Analysis: History Suggests Int’l Targeting of Tatmadaw over Rohingya Is Misguided
By Kyaw Phyo Tha 28 September 2018
YANGON—In its latest attempt to bring to account those responsible for atrocities against the Rohingya, the UN Human Rights Council on Thursday voted to set up a body to prepare evidence for use in any future prosecution brought by the International Criminal Court (ICC).
Earlier this week, the rights group Amnesty International (AI) plastered “wanted” pictures of Myanmar military chief Senior-General Min Aung Hlaing around New York City. The posters read: “Wanted for mass murder – Don’t let him get away with it.”
The public shaming campaign and the UN vote were the latest in a series of moves intended to ratchet up international pressure on Myanmar’s top general for his troops’ alleged atrocities against Rohingya in northern Rakhine State. In August last year, nearly 700,000 Rohingya fled to Bangladesh to escape security forces’ clearance operations. The operations were triggered by a series of attacks by the Arakan Rohingya Salvation Army (ARSA) on police outposts in the area. The Myanmar government has denounced ARSA as a terrorist group.

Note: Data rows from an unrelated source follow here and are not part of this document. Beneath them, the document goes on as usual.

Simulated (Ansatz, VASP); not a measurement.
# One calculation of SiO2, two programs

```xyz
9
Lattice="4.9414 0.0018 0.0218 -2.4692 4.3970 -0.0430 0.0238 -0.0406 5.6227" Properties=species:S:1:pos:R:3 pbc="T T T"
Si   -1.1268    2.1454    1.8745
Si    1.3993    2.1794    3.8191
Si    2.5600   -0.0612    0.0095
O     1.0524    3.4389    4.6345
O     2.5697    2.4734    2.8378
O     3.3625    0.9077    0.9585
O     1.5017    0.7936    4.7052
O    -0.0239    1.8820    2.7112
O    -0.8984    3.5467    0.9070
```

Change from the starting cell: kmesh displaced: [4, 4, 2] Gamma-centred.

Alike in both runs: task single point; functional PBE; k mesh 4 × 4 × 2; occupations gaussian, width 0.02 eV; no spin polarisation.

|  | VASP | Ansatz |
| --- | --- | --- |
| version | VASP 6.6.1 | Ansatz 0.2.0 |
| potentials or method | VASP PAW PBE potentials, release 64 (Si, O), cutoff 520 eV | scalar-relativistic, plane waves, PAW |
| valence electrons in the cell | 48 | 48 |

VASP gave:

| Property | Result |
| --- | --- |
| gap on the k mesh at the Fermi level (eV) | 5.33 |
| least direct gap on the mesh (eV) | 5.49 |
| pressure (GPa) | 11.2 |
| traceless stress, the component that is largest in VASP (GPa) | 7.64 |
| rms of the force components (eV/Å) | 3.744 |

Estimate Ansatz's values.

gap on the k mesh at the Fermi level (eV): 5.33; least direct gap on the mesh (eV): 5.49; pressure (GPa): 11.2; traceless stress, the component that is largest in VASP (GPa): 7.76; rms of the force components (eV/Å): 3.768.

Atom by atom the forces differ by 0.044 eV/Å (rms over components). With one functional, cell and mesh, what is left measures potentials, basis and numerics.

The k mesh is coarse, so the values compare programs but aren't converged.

Since then, Snr-Gen. Min Aung Hlaing has faced mounting international pressure. A recent UN Fact Finding Mission (FFM) recommended that he and his subordinates be referred to the ICC for ethnic cleansing and acting with “genocidal intent” against the Rohingya. During a visit to Myanmar two weeks ago, British Foreign Secretary Jeremy Hunt said the international community should consider referring Myanmar to the ICC over its treatment of the Rohingya if those responsible are not tried and held accountable inside the country. This was followed by AI’s poster campaign and the UN Human Rights Council vote.
In its relentless lobbying for action against the leadership of the Myanmar military (or Tatmadaw) over the Rohingya’s plight, the international community appears to be trying to exploit the issue to oust the military from Myanmar’s politics. The country’s controversial 2008 Constitution enshrines the Tatmadaw’s political role by reserving 25 percent of the seats in Parliament for military appointees and handing the military the reins of three security-related ministries.
It’s taken for granted that not everyone in Myanmar is pleased with the military’s involvement in the country’s politics. Over nearly five decades of military rule until 2011, Myanmar’s citizens watched the men in uniform turn their country from the most developed nation in Southeast Asia into one of its least developed. That’s why the ruling National League for Democracy (NLD) continues to push for amendments to the charter that will keep the military out of politics. It has achieved no tangible results so far, due to resistance from the military, but the country’s de facto leader, State Counselor Daw Aung San Suu Kyi, said in Singapore last month that “We shall do that through negotiation and step by step, keeping in mind our need for national reconciliation.”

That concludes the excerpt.